Discovering one charming group of rain lilies (Zephyranthes chlorosolen) at the Brazoria Wildlife Refuge was immensely satisfying, but nature had another surprise in store: a second bouquet so beautifully arranged it might have been created by a professional florist.
After admiring the second clump of flowers, I turned my attention to individual lilies scattered along the roadside, and found them teeming with life. Emerging rain lily buds, elegant as the flowers themselves, played host to a number of tiny grasshopper nymphs who hugged the slender stems.
Among the blooms, a dozen or more Lesser Meadow Katydid nymphs (genus Conocephalus ) roamed and nibbled.
Tempted by pollen and nectar, hoverflies joined the party.
Some insects secreted themselves within the flowers’ depths, closing the door behind them. Here, a spider or caterpillar might have been at work. Despite my curiosity, I chose to imagine a ‘Do Not Disturb” sign and moved on.

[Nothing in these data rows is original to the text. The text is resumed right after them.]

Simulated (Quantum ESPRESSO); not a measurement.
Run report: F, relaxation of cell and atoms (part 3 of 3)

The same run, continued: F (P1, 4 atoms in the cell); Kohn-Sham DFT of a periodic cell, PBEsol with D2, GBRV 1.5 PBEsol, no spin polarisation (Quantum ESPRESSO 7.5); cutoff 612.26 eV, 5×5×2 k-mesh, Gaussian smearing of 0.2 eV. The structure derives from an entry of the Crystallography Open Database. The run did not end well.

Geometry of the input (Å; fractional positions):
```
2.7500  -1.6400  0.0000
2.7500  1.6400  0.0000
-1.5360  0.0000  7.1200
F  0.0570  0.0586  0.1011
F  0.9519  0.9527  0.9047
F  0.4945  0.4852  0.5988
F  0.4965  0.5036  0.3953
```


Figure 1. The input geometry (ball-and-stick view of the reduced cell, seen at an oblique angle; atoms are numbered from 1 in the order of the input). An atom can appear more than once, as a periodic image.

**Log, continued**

One camera-shy crab spider retreated beneath the petals so quickly I missed a clear image, but she’d found a beautiful place to await her prey. Rather than spinning a web, many of these spiders engage in lurking: snatching up unwary visitors seeking nectar or seeds.
Even a few minutes of roadside observation confirms an important truth: as much as we enjoy decorating our homes with flowers, innumerable creatures consider the flowers themselves to be their homes: places of shelter and sustenance. We’re lucky they’re willing to invite us in.